In the ‘getting started’ section, we discussed the case of continuous data analysis. Let us revisit the analysis of the ‘data40.csv’ data set, but this time taking the discrete nature of the data into account. There are two ways to do this. The first is to read in the data all over again, as specified in step 2 of the getting-started guide, and select ‘Yes’ when asked if the data should be considered as discrete (integers). The second is to modify the model of the data that is already available as continuous, by clicking on the C button. This brings up the dialog box below (where the switch to discrete data has already been made). Closing this dialog box will change the label from C to D, hence reflecting the fact that the data is now being interpreted as discrete rather than continuous.
In case of discrete data, we can interpret the input data as a (two-way) contingency table (or counts data), as can be observed when opening the data dialog box.
The change to the Thurstone model in case of discrete data is that category boundaries are introduced (the default choice is to put these category boundaries at half-integer values). They are represented by vertically and/or horizontally dotted lines in many of the figures. In the ‘Thurstone Models (single trials)’ rendering on the left, this means that the model probability for answering in a specific category for the selected condition(2) is equal to the area under the green curve between the corresponding category boundaries, as illustrated in the right graph.
ILLMO offers several alternative renderings to visually compare the model probabilities (in the selected condition) to the observed fractions. The left figure entitled ‘nsel: fractions versus probabilities’ does so in the form of a scatterplot, while the right figure entitled ‘nsel: regular histogram/distribution’ compares the regular histogram (as observed) to the regular distribution (derived from the Thurstone modeling).
Note that by adopting Thurstone modeling, the stimulus conditions are still represented by continuous distributions, despite the fact that the input data itself is discrete. This implies that the continuous analyses introduced in the getting-started section can still be applied. One should however realize that they only produce approximate results and that the only theoretically sound way of drawing statistical inferences in such a case is the general method of confidence intervals, as obtained from the log-likelihood profile.
Discrete data, as obtained from experiments with Likert scales, are often considered to be on an ordinal scale rather than on an interval scale. Most textbooks advice to analyze such data using non-parametric methods, which can be simulated in ILLMO by selecting a rank-order mapping (using the spline dialog window).

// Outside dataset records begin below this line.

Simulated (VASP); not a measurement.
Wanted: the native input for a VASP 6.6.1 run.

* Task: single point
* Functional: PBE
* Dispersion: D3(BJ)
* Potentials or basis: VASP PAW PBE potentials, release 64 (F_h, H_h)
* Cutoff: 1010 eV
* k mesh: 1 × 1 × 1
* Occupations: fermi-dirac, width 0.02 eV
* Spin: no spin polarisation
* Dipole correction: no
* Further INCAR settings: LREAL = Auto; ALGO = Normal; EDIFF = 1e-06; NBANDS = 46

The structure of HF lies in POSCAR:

In the case of our example data, this indeed results in a lower value of the LLC and AIC, and hence is a better model description. The effect of this nonlinear mapping is that the category boundaries become non-uniformly distributed, or equivalently, that the categories themselves have unequal sizes.
Also in this non-parametric case, making inferences about the difference in the averages between both conditions can best be done using the LLP. In the example case, zero difference of the averages is on the boundary of the confidence interval, so that this difference is marginally (in)significant.
Note how the general approach of log-likelihood modeling allows to treat continuous and discrete data in a uniform way.
While in this example case, the rank-order transformation did indeed result in a better model fit, there is no theoretical argument why this should always be the case. So feel free, especially with your own data, to try out alternative non-linear transformations, such as spline or Box-Cox functions, next to no mapping at all or the ‘rank-order’ mapping. Use the AIC to establish which alternative is the best in your specific case.